Re: [Python-ideas] What about regexp string litterals : re".*" ?

Stephen J. Turnbull Fri, 31 Mar 2017 00:24:17 -0700

Abe Dillon writes:

 > Note that the entire documentation is 250 words while just the syntax
 > portion of Python docs for the re module is over 3000 words.

Since Verbal Expressions (below, VEs, indicating notation) "compile"
to regular expressions (spelling out indicates the internal matching
implementation), the documentation of VEs presumably ignores
everything except the limited language it's useful for.  To actually
understand VEs, you need to refer to the RE docs.  Not a win IMO.
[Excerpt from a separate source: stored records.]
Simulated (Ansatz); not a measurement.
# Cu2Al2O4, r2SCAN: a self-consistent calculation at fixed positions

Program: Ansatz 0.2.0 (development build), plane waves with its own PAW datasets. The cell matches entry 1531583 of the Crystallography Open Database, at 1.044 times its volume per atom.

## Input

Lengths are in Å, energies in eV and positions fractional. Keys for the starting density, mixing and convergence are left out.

 > > You think that example is more readable than the proposed transalation
 > >     ^(http)(s)?(\:\/\/)(www\.)?([^\ ]*)$
 > > which is better written
 > >     ^https?://(www\.)?[^ ]*$
 > > or even
 > >     ^https?://[^ ]*$
 > 
 > 
 > Yes. I find it *far* more readable. It's not a soup of symbols like Perl
 > code. I can only surmise that you're fluent in regex because it seems
 > difficult for you to see how the above could be less readable than English
 > words.

Yes, I'm fairly fluent in regular expression notation (below, REs).
I've maintained a compiler for one dialect.

I'm not interested in the difference between words and punctuation
though.  The reason I find the middle RE most readable is that it
"looks like" what it's supposed to match, in a contiguous string as
the object it will match will be contiguous.  If I need to parse it to
figure out *exactly* what it matches, yes, that takes more effort.
But to understand a VE's semantics correctly, I'd have to look it up
as often as you have to look up REs because many words chosen to notate
VEs have English meanings that are (a) ambiguous, as in all natural
language, and (b) only approximate matches to RE semantics.

 > I could tell it only matches URLs that are the only thing inside
 > the string because it clearly says: start_of_line() and
 > end_of_line().

That's not the problem.  The problem is the semantics of the method
"find".  "then" would indeed read better, although it doesn't exactly
match the semantics of concatenation in REs.

 > I would have had to refer to a reference to know that "^" doesn't
 > always mean "not", it sometimes means "start of string" and
 > probably other things. I would also have to check a reference to
 > know that "$" can mean "end of string" (and probably other things).

And you'll still have to do that when reading other people's REs.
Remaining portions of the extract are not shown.